Reputation: 91
I want to implement an external Merge Sort in Scala. It is used to sort huge files which can not fit in the main memory in their entirety.
Details can be found here :- How external merge sort algorithm works?
Now, I need to read chunks of the file, sort it and write it to disk etc etc
What's the most idiomatic / functional way of reading/writing a huge file in parts ?
Upvotes: 0
Views: 595
Reputation: 17933
Chunked Sorting/Writing
Suppose you want to keep N numbers in memory at a time and further suppose that you are given a function which writes the N sorted numbers to a file:
val N : Int = ???
val writeToFile : Seq[Int] => Unit = ???
As indicated in your question, an Iterator can be used to only keep N numbers in RAM at a time to sort them and write them to the intermediate files:
val sourceFileName : String = ???
val sortAndWrite : Seq[Int] => Unit =
(_.sorted) andThen writeToFile
Source
.fromFile(sourceFileName)
.getLines
.map(_.toInt)
.grouped(N)
.foreach(sortAndWrite)
Now you have each group of N numbers in a different file. The only thing left to do is merge the files together.
Merging
Given some reading function that returns the Iterators from each of the sub-files:
val subFiles : Iterable[Iterator[String]] = ???

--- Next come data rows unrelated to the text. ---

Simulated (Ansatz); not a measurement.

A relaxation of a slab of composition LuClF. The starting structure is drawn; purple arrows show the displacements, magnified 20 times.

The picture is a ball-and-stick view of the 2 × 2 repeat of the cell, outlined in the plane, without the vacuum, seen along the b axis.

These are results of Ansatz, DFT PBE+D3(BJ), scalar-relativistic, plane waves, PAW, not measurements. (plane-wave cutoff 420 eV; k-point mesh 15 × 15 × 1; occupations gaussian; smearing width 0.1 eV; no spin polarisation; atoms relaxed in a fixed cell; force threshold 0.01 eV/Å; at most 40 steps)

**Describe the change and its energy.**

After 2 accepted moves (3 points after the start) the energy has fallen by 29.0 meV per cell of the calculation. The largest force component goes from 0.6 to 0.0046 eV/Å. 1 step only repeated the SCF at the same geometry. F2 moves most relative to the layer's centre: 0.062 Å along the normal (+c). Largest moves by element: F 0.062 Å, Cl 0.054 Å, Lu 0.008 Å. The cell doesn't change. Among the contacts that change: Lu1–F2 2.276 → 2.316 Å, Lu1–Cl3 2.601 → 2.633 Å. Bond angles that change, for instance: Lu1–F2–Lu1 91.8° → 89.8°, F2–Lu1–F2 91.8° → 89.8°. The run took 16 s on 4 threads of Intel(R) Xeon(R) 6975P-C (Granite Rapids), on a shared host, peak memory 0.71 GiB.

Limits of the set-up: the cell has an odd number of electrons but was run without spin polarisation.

We can write a function that will return a new Iterator that gets the values from each file and sorts them:
val mergeSort : Iterable[Iterator[String]] => Iterator[Int] =
(fileIterators) => {
val nonEmptyFiles = fileIterators filter (_.hasNext)
nonEmptyFiles
.map(_.next)
.map(_.toInt)
.sorted
.toIterator ++ mergeSort(nonEmptyFiles)
}
Note: the above function will keep a single Integer
in memory for each file, therefore the RAM usage is dependent on how many different files that writeToFile
created.
Now just write the values to a file:
val destinationFileName : String = ???
val writer : Writer = new FileWriter(destinationFileName)
mergeSort(subFiles) foreach (i => writer write i.toString)
Imperfect Sorting
One thing to note: if N is small and the source file is not sufficiently random then the solution will not produce a perfect sort. Example: suppose N = 2
and the initial list was [10,11,0,1]
then the algorithm, after one pass, would produce [0,10,1,11]
as the result.
Upvotes: 2